Equality is the new standard of inclusive justice — and it is being vigorously policed by the ‘minority fundamentalists’ whose battle cry it has become. Falling short by failing to ‘treat people the same’ is tantamount to an egregious secular sin often punished by the courts; where legal sanctions are brought to bear on those who deviate from the nostrums of political correctness.
These new fundamentalists will use any tactic in their playbook to punish those who think differently in their struggle to liberate the ‘oppressed.’ But identifying the ‘oppressed’ can be harder than it looks. Is ‘oppression’ defined in terms of race or gender or sexual orientation? Or religious belief? It can be hard to tell.
Take, for example, advocates of same-sex marriage and gender diversity. When they face criticism from a Christian bishop proclaiming the church’s traditional teaching on marriage and sexuality, diversity warriors resort to vilification and legal action. They’ll try to use the full force of anti-discrimination laws to win ‘justice.’
But they fall strangely silent when confronted by other kinds of criticism. The armory of self-righteousness is discreetly set aside — and calls to storm the barricades of prejudice fall silent — when criticism comes from, say, the president of the Australian National Imams Council Shady Alsuleiman in setting out Islam’s teaching on human sexuality.
This yawning paradox became apparent after Prime Minister Malcolm Turnbull had extended the hand of friendship to Australian Muslim leaders by hosting an iftar dinner to mark the end of the holy season of Ramadan. It was a generous gesture and Sheikh Alsuleiman was on the guest list. But then it turned out that he was also on record proclaiming traditional Islamic teaching about homosexuality.
If, on the one hand, you were a secular, western liberal, you might well describe the teaching as ‘homophobic.” And that’s precisely how the Prime Minister did describe it. “I condemn, I deplore homophobia wherever it is to be found,” said Turnbull, who seemed to think the sheikh was venting his private views. But if you were a faithful and devout Muslim, you’d probably recognize the sheikh’s pronouncement for what it is: traditional Islamic teaching.
This was just the point made by Australia’s Grand Mufti, Dr Ibrahim Mohammed, who came to Alsuleiman’s defence. “That which Sheikh Shady has said regarding homosexuality is simply a conveyance of religious fact,” said Dr Mohammed, “which is known to every practicing person in the Jewish, Christian and Muslim faiths.”

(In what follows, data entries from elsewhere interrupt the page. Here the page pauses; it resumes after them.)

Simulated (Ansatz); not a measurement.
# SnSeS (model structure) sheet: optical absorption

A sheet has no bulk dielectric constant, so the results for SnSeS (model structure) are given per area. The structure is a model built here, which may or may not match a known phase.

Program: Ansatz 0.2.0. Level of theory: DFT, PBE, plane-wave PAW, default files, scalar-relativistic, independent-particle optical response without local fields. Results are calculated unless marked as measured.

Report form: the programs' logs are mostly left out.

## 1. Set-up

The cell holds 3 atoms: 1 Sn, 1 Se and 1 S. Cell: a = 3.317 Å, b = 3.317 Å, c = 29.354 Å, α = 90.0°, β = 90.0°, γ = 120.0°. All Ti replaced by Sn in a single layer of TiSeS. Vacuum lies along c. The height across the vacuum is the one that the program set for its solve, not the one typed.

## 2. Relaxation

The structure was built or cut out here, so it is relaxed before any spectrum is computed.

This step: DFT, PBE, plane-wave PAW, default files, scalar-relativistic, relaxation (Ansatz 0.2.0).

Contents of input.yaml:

Leave to one side the question of whether or not the Grand Mufti is qualified to declaim on Jewish and Christian theology. The point Dr Mohammed was making was both simple and important: Sheik Alsuleiman was not expressing a personal point of view but rather the mainstream position of Islam and sharia. As one commentator remarked, “Telling the sheikh to reject the sharia is like telling a pope to get over the virgin birth.”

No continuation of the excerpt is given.